I don’t understand the obsession some people have with the parentheses. They basically fade into the background and when you do look at them it’s because they are informative. They are no more cognitively burdensome than the space bar.




Exactly. Totally baffled by the supposed popular reaction to parens. (However I use IDEs that match and color parens so maybe then didn't have such in the olden days referenced here.)

Not having S-expressions is weird. Not being able to drop my cursor anywhere and with a few keystrokes to expand my selection "grab" a referentially transparent value expression and just relocate it or move it or evaluate in the REPL. What are all these other PLs and programmers even doing?
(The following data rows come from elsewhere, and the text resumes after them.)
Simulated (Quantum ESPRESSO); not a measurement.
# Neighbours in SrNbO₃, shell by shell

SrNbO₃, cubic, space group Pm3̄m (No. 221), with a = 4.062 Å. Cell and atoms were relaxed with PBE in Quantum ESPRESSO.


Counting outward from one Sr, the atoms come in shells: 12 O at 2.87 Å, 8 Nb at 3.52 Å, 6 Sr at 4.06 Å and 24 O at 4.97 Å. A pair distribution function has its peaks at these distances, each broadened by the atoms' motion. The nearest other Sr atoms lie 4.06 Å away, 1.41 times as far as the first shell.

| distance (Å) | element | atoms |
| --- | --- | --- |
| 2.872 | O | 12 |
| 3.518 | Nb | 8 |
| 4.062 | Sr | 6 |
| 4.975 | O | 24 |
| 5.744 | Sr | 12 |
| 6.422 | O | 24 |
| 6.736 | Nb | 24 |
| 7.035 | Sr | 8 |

A lot of languages pointlessly make a distinction between a statement and an expression. I can’t imagine why anyone would want that.


It's one of the things I love the most in Rust, and was previously just seen in functional languages.

Even scripting languages like Python feel clunkier than Rust due to the unnecessary statement/expression distinction.


I like Racket's way of handling them, to a degree. Each of {}, [], and () are interchangeable, and the use of [] is mostly down to convention. For example, it is often used in let bindings:

    (define x
      (let ([a 1]
            [b 2])
          (+ a b)))
By to a degree, I would actually prefer if the convention was enforced.


The convention is enforced in Clojure. [] for bindings, {} for maps.


It is not a convention in Clojure. (), [], {}, #{} represent different data structures.


It's really just syntactic sugar, so I would agree with the statement that the convention is being enforced.


You get different data structures. I.e. printing #{ 1 1 2 2 } prints #{ 1 2 } whereas [ 1 1 2 2 ] prints [ 1 1 2 2].


Not exactly, it uses square brackets for vectors sometimes and curly brackets for maps sometimes, yet other times it uses square brackets for maps:

  (let [a 1 b 2] (+ a b))
Instead of:

  (let {a 1 b 2} (+ a b))
(I think my map notation may be wrong, I always just bounce off Clojure so I'm bound to make mistakes).


I quite like how fennel handles it as well, {} for standard lua tables and [] for arrays, but [] stands to define variables in a let binding. Of course this comes from Lua's quirks, but its a nice, sane way to handle it.


This is an old feature of some Scheme implementations. There are also books where the Scheme code is written this way, IIRC.